Posted April 15, 2019 | Amazon | Apple | Cloud | EU | Google | Windows


Today, the European Union official approved a controversial Copyright Directive that could hobble many big US tech firms in the region.

“Today the Council of the European Union gave its green light to the new Copyright Directive which will bring concrete benefits to citizens, the creative sectors, the press, researchers, educators, and cultural heritage institutions,” a European Commission press release notes. “The reform will adapt copyright rules to today’s world, where music streaming services, video-on-demand platforms, news aggregators and user-uploaded-content platforms have become the main gateways to access creative works and press articles.”

The EU believes that its Copyright Directive will “boost high-quality journalism” and “offer better protection for European authors and performers.” But critics say the new rules go too far by requiring infringing tech firms to onerously police the content users post on their websites and then move quickly to get the proper permissions or remove the content.

19 EU members states supported the rules change, but six— Italy, Finland, Luxembourg, the Netherlands, Poland, and Sweden—opposed it. Belgium, Estonia, and Slovenia abstained.

Google, as perhaps the most obvious target of the Copyright Directive, lobbied heavily against it.

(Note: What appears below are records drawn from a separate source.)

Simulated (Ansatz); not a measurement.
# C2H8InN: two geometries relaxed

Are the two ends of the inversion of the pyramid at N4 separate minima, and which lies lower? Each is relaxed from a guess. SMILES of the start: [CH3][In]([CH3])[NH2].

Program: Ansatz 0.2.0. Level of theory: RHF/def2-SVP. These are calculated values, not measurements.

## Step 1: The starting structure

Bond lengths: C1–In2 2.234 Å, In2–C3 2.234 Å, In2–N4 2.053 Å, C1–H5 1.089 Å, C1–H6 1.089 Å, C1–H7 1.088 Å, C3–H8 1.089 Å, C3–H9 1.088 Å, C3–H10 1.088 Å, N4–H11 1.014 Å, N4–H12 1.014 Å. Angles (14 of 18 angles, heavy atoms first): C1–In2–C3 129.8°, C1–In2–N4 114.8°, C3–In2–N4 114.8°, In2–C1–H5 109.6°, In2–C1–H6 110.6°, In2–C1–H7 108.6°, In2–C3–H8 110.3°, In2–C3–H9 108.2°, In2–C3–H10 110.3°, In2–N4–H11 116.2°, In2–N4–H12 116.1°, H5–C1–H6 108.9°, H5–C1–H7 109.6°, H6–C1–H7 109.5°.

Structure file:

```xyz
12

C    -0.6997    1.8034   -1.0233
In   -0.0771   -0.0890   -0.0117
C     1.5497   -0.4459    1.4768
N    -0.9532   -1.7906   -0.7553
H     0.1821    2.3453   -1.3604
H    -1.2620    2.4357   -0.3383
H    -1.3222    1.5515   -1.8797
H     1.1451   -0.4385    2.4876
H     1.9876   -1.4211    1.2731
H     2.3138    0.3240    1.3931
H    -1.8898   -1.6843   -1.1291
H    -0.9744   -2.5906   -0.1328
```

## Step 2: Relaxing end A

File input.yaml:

“The directive would not help, but rather hold back, Europe’s creative and digital economy,” Google senior vice president Kent Walker wrote previously of the new rules. “This [directive] hurts small and emerging publishers, and limits consumer access to a diversity of news sources.”

The good news? Nothing moves quickly in the EU. The new rules were first proposed almost three years ago and member states have two years before they need to add the directive into their national legislation.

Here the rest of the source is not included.